Bahamas Ferries: No more defiance of PM


Tribune Business Editor

Bahamas Ferries was yesterday said to have pledged it will not continue using Marsh Harbour’s public dock in defiance of orders issued by its third largest shareholder - the prime minister.

James Albury, the Abaco parliamentary secretary in the Prime Minister’s Office, told Tribune Business that the inter-island transportation provider had promised not to persist in using Union Jack Dock to fulfill its contract for transporting Baker’s Bay employees and construction workers to the multi-million dollar Great Guana Cay development.
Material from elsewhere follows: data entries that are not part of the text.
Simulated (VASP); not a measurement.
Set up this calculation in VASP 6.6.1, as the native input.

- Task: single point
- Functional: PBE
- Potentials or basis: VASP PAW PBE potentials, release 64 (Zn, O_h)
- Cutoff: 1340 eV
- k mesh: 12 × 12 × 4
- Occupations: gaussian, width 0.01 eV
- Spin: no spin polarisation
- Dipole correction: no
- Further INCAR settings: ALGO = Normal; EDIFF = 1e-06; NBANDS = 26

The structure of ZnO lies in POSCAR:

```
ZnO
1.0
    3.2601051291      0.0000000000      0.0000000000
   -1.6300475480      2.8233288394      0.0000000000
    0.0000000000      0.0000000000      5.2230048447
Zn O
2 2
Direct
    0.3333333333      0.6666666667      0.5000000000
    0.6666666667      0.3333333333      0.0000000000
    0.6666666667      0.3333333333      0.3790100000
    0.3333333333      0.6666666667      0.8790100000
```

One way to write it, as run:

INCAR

While suggesting that the controversy had arisen from “miscommunication and misunderstanding”, Mr Albury said Bahamas Ferries’ pledge was merely the “first step” in addressing the wider concerns of Marsh Harbour residents.

He confirmed that Dr Hubert Minnis had given “a directive” that Bahamas Ferries was not to use Union Jack Dock, a public dock, for the embarkation/unloading of Baker’s Bay personnel or the berthing of its vessels given that this would involve using the facility for a commercial purpose.

However, multiple photos and social media postings sent to Tribune Business confirmed that Bahamas Ferries used the dock for exactly this purpose on Friday - the very day it took over the Baker’s Bay contract from previous provider, Albury’s Ferry.

This meant the company defied a directive from its third largest shareholder. Dr Minnis, who will have taken no part in the company’s affairs since becoming prime minister, is listed in Bahamas Ferries’ 2017 annual returns - widely circulated on social media - as owning 305 of the company’s 5,015 ordinary shares - or just six percent.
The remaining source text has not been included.